How To Parse Or Scrape XML Sitemaps with lxml and Python

As a blogger and developer, staying informed about the latest trends and topics in your niche is essential.

Getting a complete and easy to view list of what your competitors write will certainly be useful.

However, manually scouring through numerous blog pages can be time-consuming.

Fortunately, there’s a more efficient solution : scraping sitemaps using Python.

In this guide, I’ll walk you through the process of extracting blog titles from a sitemap and exporting them into a CSV file.

Note : If you aren’t familiar about scraping yet, I recommend you first read my beginner friendly guide on web scraping with lxml and Python.

Goal And Overview

Before we dive into the code, let’s outline our goal and import the necessary libraries.

Our objective is to scrape all the blog titles and URLs listed in a sitemap and save them in a CSV format.

For practice, we’ll use HubSpot’s sitemap.

We’ll be using the lxml library for parsing XML, requests for fetching the sitemap, and csv for exporting the scraped data into CSV.
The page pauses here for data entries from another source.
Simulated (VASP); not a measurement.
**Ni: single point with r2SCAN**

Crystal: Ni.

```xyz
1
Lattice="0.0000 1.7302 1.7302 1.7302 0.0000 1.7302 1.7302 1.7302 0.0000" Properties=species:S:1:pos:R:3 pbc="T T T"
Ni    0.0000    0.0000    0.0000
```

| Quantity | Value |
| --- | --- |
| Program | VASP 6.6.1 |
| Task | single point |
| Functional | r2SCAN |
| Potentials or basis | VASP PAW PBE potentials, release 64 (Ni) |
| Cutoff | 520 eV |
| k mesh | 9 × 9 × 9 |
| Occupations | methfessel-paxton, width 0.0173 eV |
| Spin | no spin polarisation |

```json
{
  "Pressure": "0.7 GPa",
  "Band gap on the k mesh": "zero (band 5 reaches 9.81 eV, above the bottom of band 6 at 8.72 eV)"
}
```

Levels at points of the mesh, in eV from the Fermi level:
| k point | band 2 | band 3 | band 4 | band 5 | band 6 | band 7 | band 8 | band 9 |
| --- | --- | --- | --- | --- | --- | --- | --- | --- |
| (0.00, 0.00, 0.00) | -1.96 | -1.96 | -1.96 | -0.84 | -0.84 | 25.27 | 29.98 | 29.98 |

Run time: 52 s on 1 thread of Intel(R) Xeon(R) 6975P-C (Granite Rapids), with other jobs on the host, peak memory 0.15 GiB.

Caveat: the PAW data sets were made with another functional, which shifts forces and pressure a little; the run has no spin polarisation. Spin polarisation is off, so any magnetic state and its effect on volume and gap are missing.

One final thing to do before we can dive into the code is analyzing the target sitemap. We have to identify what to scrape and where are they located.

Analyzing HubSpot’s Sitemap

Let’s take a quick look at HubSpot’s sitemap.xml.

What we want to extract are the URLs containing blog and later also clean the URLs into the title. Then, we will export those extracted data to CSV.

The URLs are located inside the <loc> tags, so that’ll be our XPath.

//loc/text()

But, there’s still one problem.

Scraping XML is a bit different form scraping HTML, there’s a rule or convention we have to follow.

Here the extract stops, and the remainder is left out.